Tuesday, March 23, 2010

A Fundamental, Pervasive Misunderstanding of Government

I've been thinking a lot more recently about the problems with governments in general, and the government of the US in particular. I'm sure that's largely motivated by the huge expansion of socialist government control recently, but the problem is not confined to just the Socialist party currently in power; there were many issues with the previous Republican party as well, and with the government in general. It would certainly behoove the American people to address the recent egregious government abuses (and throw out as many of the responsible Congress-scum as possible), but it's also worthwhile to look at the bigger picture, and see what can be done to address the more systemic problems.

For example, one of the challenges in a representative democracy is that the leadership, and by extension the actions of the leadership, are limited by how intelligent and informed the voting populace is. In an ideal world, you get direct representation, and a government which works for the benefit of the people, and is accountable to their wishes and the betterment of the country; in the real world, you get the Obamanation, where everything is for sale, corruption is rampant, and the government takes advantage of the gullibility of the people to operate directly against the interests of the country, and for their own collective advantage. Clearly the current system is badly broken, and if it is allowed to continue to operate as it currently functions, America as a free country experiment is doomed to failure. It's less clear, however, how to fix it; as long as the people are allowed to elect the "representatives", and do so in an idiotic, uninformed, misguided, or selfish (ie: own interests above the country's) manner, America will still be dismantled by those who would take advantage of the collective stupidity of the masses.
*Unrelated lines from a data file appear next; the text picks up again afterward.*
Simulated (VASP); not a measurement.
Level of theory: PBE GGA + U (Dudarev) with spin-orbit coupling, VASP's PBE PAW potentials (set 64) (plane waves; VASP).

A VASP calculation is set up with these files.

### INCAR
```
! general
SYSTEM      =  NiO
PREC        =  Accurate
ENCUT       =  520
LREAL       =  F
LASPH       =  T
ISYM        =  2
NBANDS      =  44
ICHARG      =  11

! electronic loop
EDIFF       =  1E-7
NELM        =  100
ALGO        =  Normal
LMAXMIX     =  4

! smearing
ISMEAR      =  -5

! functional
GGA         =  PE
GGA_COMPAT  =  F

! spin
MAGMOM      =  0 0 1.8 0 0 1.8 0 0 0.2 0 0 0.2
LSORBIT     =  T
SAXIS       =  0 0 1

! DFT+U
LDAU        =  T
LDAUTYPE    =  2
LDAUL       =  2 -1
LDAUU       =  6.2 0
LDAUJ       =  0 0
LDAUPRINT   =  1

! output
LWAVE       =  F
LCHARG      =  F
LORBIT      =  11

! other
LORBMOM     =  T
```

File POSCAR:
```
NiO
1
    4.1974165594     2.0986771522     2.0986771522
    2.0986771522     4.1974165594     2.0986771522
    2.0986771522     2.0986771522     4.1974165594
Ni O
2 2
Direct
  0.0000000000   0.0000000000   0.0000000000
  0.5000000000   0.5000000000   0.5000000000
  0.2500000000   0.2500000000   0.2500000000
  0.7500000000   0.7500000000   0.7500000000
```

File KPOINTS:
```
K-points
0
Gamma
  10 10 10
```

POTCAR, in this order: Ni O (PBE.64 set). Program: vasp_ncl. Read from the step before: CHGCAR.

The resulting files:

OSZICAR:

Now, something which I have long understood, and clearly the founding fathers understood, is evidently sorely lacking from the collective consciousness of the voting populace. That is, the idea that government is a necessary evil: it exists to serve several vital social roles which cannot (as far as anyone has devised) be effectively served by any other mechanism (such as national defense, and the other principles spelled out in America's Declaration of Independence). However, government is inefficient and dangerous doing even its vital roles, and even more so for any other responsibilities and powers it assumes. The concept that "the government should/will do more to improve this" shouldn't really have a place in intelligent discussion, as virtually any time the government expands its actions and/or scope of power, it does so to the detriment of the people. Moreover, the idea that a bigger or more involved government is somehow better for the people is possibly one of the biggest, most dangerous, and most implausible myths ever propagated by Socialist and their complacent or unwitting supporters. If we, the people, could somehow abolish one lie from the consciousness of the voting population, we could do worse than getting rid of the idea that government is anything more than a necessary evil, which needs to be kept in check, lest it consume everything good about the country.

Unfortunately, I don't have any good answers for how to better educate the voting populace, and I'm not sure that's the answer anyway. It's clear, though, that our current system is very broken, and getting more so with each passing year, and if we the people don't manage to enact some systemic fixes, we soon may not be able to at all.

1 comment:

  1. I agree people need to stop thinking of gov't-involvement as a good way to solve problems. It seems to me people accept sending large amounts of money to Washington and then the game is to see how much you can get back. I like to see my local politicians working to get some of that federal money for our state and county, but that's really not a productive use of human effort. It would be better if we sent less taxes in the first place.

    All of this talk of "socialism" though makes it seem like your argument is ideological. Some people who condemn deficit spending today said nothing when we were doing it five years ago with much less justification.

    IMHO it's not as simple as "gov't is always a problem". In the healthcare discussion, I can understand the reasoning of spreading risk of illness among the entire population, even those who neglected to purchase health insurance before getting sick. But as you say, it invariably metastasizes into "just let us handle your problems". You cannot, IMHO, hire gov't to manage the day-to-day issues of your life and be free.

    I would love to see someone get a majority by reducing gov't spending simultaneously on Democratic projects (things designed to help people) and Republic projects (guns and jails and anything designed to punish people). I don't know politically how to make that happen.